The key to John's past might be 'Oliver Twist' and ballet.

Huston's character and her training facility provide a glimpse into John's past, though it's not a particularly clear one. The idea of the school, according to Kolstad, was introduced by writer Shay Hatten, who came on to help with the Parabellum screenplay. "We weren't quite sure if John went to this school or was an outlier and it was something different," he says. "We've all seen those institutions where you're trained to be an assassin, and shit man, I love those movies as much as the next guy... but I want to make sure that John will always be an outlier."

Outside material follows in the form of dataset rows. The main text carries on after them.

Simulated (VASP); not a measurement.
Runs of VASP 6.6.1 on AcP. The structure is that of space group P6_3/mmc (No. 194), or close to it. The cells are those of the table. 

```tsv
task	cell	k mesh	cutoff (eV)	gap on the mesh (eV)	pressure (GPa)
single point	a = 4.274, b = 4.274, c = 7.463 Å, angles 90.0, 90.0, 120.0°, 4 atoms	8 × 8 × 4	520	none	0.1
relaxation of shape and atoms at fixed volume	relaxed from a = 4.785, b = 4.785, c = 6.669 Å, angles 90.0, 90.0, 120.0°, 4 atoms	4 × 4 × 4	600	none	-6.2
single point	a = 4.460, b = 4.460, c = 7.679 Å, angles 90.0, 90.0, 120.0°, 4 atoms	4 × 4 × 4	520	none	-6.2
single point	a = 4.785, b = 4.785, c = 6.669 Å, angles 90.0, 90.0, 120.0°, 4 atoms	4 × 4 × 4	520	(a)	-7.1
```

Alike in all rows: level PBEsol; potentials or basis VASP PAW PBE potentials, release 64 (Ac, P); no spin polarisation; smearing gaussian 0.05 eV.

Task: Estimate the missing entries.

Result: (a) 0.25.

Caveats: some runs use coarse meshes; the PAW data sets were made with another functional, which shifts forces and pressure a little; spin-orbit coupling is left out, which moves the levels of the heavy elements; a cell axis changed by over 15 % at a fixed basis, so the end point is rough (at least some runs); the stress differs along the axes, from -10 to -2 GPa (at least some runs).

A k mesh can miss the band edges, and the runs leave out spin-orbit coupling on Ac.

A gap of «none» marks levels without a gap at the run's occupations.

The Wick movies have always flirted with Russian culture (one of John's nicknames is Baba Yaga, and the fighting is indebted to the Soviet-invented martial art sambo) and Huston's The Director fits within that motif. But Stahelski also sees her as a Fagin-type, after the character who trains orphans to become pickpockets in Charles Dickens' Oliver Twist -- except she turns orphans into killers. And, well, dancers. New York City Ballet star Tiler Peck choreographed the ballet sequences.

"We thought if John had a background, these are pretty badass people he'd learn from," Stahelski says. "And I also know enough about ballet to know they are some of the toughest athletes on the planet."

John Wick rides a horse. | Lionsgate

Keanu spent three months learning how to ride a horse.

How did Stahelski get the idea to put John Wick on a horse and run him through the streets of New York? Simply by walking around the city, which remains John's home base. "Most of what you've seen in the New York aspect of any of the John Wicks is just me just walking around the streets," he says. "That's how we found the horse stables and [thought], 'Oh, there will be horses.'" And then Keanu got on a horse. "He was very good on a horse, but riding a horse on pavement in Brooklyn with motorcycles and hanging off the side is a learned skill," Stahelski says. "We got some of the best stunt trick riders to teach him how to do all that stuff, and he spent three months just riding a horse. But he's already pretty good on it."

John, Sofia, and two fierce pups. | Lionsgate

Obviously there are also assassin dogs.

Since I'm now on the subject of animal stunts, I might as well talk about the dogs that fight in tandem with Berry's Sofia. According to Kolstad, they wanted to incorporate fighting Belgian Malinois into Chapter 2, but couldn't fit them into the narrative. "We always joke about doing kung fu and gun fu and knife fu. [So] the joke of the second was dog fu, but we just ran out of time. But going into the third one, and to actually show fucking dog fu, it makes sense as much as it makes sense in the world of John Wick."

Eventually five dogs were hired to perform different skills, although Sofia walks around with two in her entourage. "Just the logistics of getting five dogs to Morocco is little tricky," Stahelski says. Because of the circumstances of the scene, Berry had to learn how to give the dogs marching orders just as she does on screen. "Halle had to be trained to specifically be their trainer on camera," Stahelski says. "Because we shoot so wide, you can't hide trainers. So when you see her character giving a command on screen, the words you're hearing are actual command words." And, yes, that is an actual dog named Sam who scales a building to take out a foe.

Naturally, this all fits within the John Wick ethos. Underneath all the mythology, these movies are about fights and a deep bonds with pets.